For a random variable X, the rth population L-moment is [1]

${\displaystyle \lambda _{r}=r^{-1}\sum _{k=0}^{r-1}{(-1)^{k}{\binom {r-1}{k}}\mathrm {E} X_{r-k:r}},}$

where Xk:n denotes the kth order statistic (kth smallest value) in an independent sample of size n from the distribution of X and ${\displaystyle \mathrm {E} }$ denotes expected value. In particular, the first four population L-moments are

${\displaystyle \lambda _{1}=\mathrm {E} X}$
${\displaystyle \lambda _{2}=(\mathrm {E} X_{2:2}-\mathrm {E} X_{1:2})/2}$
${\displaystyle \lambda _{3}=(\mathrm {E} X_{3:3}-2\mathrm {E} X_{2:3}+\mathrm {E} X_{1:3})/3}$
${\displaystyle \lambda _{4}=(\mathrm {E} X_{4:4}-3\mathrm {E} X_{3:4}+3\mathrm {E} X_{2:4}-\mathrm {E} X_{1:4})/4.}$

Note that the coefficients of the k-th L-moment are the same as in the k-th term of the binomial transform, as used in the k-order finite difference (finite analog to the derivative).

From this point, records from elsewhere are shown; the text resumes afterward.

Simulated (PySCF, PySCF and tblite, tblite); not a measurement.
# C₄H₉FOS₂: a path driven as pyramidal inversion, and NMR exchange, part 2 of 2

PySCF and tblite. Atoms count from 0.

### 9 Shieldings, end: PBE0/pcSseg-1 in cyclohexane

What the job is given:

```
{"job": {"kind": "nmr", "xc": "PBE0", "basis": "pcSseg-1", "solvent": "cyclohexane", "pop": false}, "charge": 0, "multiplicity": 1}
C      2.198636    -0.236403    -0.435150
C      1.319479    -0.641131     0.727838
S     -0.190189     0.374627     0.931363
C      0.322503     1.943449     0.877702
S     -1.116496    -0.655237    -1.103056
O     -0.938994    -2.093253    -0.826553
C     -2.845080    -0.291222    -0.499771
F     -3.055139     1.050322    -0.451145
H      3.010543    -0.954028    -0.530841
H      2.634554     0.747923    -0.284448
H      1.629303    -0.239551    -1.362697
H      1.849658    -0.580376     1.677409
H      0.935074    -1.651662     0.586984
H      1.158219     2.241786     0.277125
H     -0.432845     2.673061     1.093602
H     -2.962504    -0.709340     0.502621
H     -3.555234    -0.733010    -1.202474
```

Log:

The first two of these L-moments have conventional names:

${\displaystyle \lambda _{1}={\text{mean, L-mean or L-location}},}$
${\displaystyle \lambda _{2}={\text{L-scale}}.}$

The L-scale is equal to half the Mean absolute difference. [5]

## Sample L-moments

The sample L-moments can be computed as the population L-moments of the sample, summing over r-element subsets of the sample ${\displaystyle \left\{x_{1}<\cdots hence averaging by dividing by the binomial coefficient:

${\displaystyle \lambda _{r}=r^{-1}{\tbinom {n}{r}}^{-1}\sum _{x_{1}<\cdots

Grouping these by order statistic counts the number of ways an element of an n-element sample can be the jth element of an r-element subset, and yields formulas of the form below. Direct estimators for the first four L-moments in a finite sample of n observations are: [6]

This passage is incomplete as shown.